Alibaba has updated its Qwen image model with new editing tools for both visual and semantic changes.
Qwen-Image-Edit is built on Alibaba's 20-billion-parameter Qwen-Image model and combines two processing strategies: Qwen2.5-VL handles semantic control, while a Variational Autoencoder (VAE) manages the visual appearance. Alibaba hasn't shared detailed technical information about the architecture yet.
According to Alibaba, the system can handle everything from simple touch-ups to complex semantic edits. Appearance editing lets users change specific areas while keeping the rest of the image untouched. Semantic editing makes it possible to modify pixels across the entire image, but the main subject stays consistent.
Video: Alibaba
Two editing modes for different workflows
For semantic editing, Alibaba demonstrates how the model can create new IP content featuring its Capybara mascot. Even when most pixels change, the character remains recognizable.

Other use cases include generating new perspectives with 90- or 180-degree object rotations and using style transfer for avatar creation, such as converting portraits into Studio Ghibli-style images.

Qwen Image Edit can also add signs with realistic reflections, remove stray hairs, change letter colors, and edit backgrounds or clothing.

Bilingual text editing with step-by-step correction
One of Qwen Image Edit's main strengths is its ability to edit text in both Chinese and English. The system can add, remove, or change text directly in images while preserving the original font, size, and style.

Users can draw bounding boxes around incorrect or unwanted text. The model then updates those marked areas. While it sometimes struggles with rare or unusual characters like "稽," users can make step-by-step edits, marking specific spots and having the model refine the results until they are satisfied.
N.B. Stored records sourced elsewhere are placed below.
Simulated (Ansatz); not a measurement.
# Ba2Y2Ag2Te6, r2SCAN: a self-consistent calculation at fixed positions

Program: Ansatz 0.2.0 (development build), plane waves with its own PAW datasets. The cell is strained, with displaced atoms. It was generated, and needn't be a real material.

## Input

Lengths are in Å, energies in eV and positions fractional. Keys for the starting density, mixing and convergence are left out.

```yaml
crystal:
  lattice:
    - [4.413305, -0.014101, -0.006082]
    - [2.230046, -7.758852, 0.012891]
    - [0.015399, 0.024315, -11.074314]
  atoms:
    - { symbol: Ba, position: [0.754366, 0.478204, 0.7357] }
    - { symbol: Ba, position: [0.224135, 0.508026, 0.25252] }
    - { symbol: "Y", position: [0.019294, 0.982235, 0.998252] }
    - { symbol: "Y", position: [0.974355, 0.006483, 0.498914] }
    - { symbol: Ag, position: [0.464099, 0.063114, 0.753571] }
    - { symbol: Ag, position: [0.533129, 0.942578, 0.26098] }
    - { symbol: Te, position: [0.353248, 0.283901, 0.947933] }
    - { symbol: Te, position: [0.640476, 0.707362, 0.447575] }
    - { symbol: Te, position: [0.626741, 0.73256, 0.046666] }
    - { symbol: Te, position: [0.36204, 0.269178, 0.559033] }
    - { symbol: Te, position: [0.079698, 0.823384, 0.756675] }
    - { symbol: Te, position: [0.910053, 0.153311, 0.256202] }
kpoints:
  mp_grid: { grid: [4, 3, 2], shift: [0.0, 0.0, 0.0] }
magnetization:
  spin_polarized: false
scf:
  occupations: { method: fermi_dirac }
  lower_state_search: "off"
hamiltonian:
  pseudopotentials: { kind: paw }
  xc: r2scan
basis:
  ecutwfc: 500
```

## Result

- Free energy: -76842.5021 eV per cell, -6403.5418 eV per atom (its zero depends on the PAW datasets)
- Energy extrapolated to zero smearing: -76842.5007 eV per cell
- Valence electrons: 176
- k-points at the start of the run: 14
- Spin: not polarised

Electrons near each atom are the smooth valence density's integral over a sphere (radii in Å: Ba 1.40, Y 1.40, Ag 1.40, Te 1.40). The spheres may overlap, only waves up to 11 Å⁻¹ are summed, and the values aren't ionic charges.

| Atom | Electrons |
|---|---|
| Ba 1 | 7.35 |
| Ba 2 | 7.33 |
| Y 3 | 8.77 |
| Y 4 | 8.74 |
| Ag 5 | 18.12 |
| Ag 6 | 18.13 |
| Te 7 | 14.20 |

Alibaba says Qwen Image Edit delivers state-of-the-art performance on public image editing benchmarks, though it hasn't shared specific numbers. The model is available through Qwen Chat's "Image Editing" feature and can also be found on Github, Hugging Face, and Modelscope.
Qwen Image Edit reflects just how quickly targeted image editing and text rendering are advancing. Until recently, it was difficult for AI to change only specific parts of an image without disrupting everything else.
Black Forest Labs has also entered the space with Flux.1 Context, a model that combines text-to-image generation and image editing. But Flux.1 Context still shows visible artifacts in longer editing chains and sometimes has trouble handling prompts accurately.